Truths

Buried with Christ

So they took the body of Jesus and bound it in linen cloths with the spices, as is the burial custom of the Jews. – John 19:40

In the season of Lent, we are invited afresh to wholeheartedly follow Jesus. This journey begins in the desert and today reaches its final destination: the tomb.

This day has been called many things throughout history: Holy Saturday, Easter Saturday, and Easter Eve, to name but a few. It is a day that is quietly wedged in between the pain of Good Friday and the triumph of Easter Sunday.

If we aren’t careful we will blink and miss it! Yet, if we can quiet our spirits and limit the day’s activities and distractions, we will hear an invitation to enter into the silence and solitude of the tomb, because it’s in the tomb that the reality of the cross is made inescapably clear.

Before we enter into the joy of Easter Sunday, we must first let ourselves feel the desperation and longing of Holy Saturday. Feel the finality of death, the chill of the tomb. Don’t rush ahead. Meditate again on the depths God went to for us and for our salvation.

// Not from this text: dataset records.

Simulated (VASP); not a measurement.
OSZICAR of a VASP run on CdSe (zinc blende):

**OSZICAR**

Part of believing in the power of Jesus’ victory over death is trusting him when he says he will accomplish the same victory in our own lives.

Jesus’ descent to the dead is the ultimate display of God’s love for us, for in so doing he brings his healing presence to our deepest place of need.

Death is the ultimate alienation from an eternal God, so it is death itself that Jesus takes upon himself to reconcile us to God (Col. 1:20). The tomb, once seen as a symbol of the triumph of death, is now the launching pad from which eternal life springs forth!

“We were buried therefore with him by baptism into death, in order that, just as Christ was raised from the dead by the glory of the Father, we too might walk in newness of life.” – Romans 6:4

In order to live in the abundance of resurrection life, are we willing to first be baptized into the death of Christ? Are we willing to give up control of anything that keeps us from new life in Christ? Can we trust that God will replace fear, insecurity, and anxiety with trust, confidence, and peace?

Part of believing in the power of Jesus’ victory over death is trusting him when he says he will accomplish the same victory in our own lives. Since God is reconciling all things to himself, even sin and death, there is nothing in your life that God cannot heal and make new! Trust him today, believing that as we meet him in his death, we will more gloriously meet him in his resurrection.

Prayer: Father, thank you that you love us enough to meet us in our deepest place of need and restore us to full relationship with you through the death and resurrection of Jesus.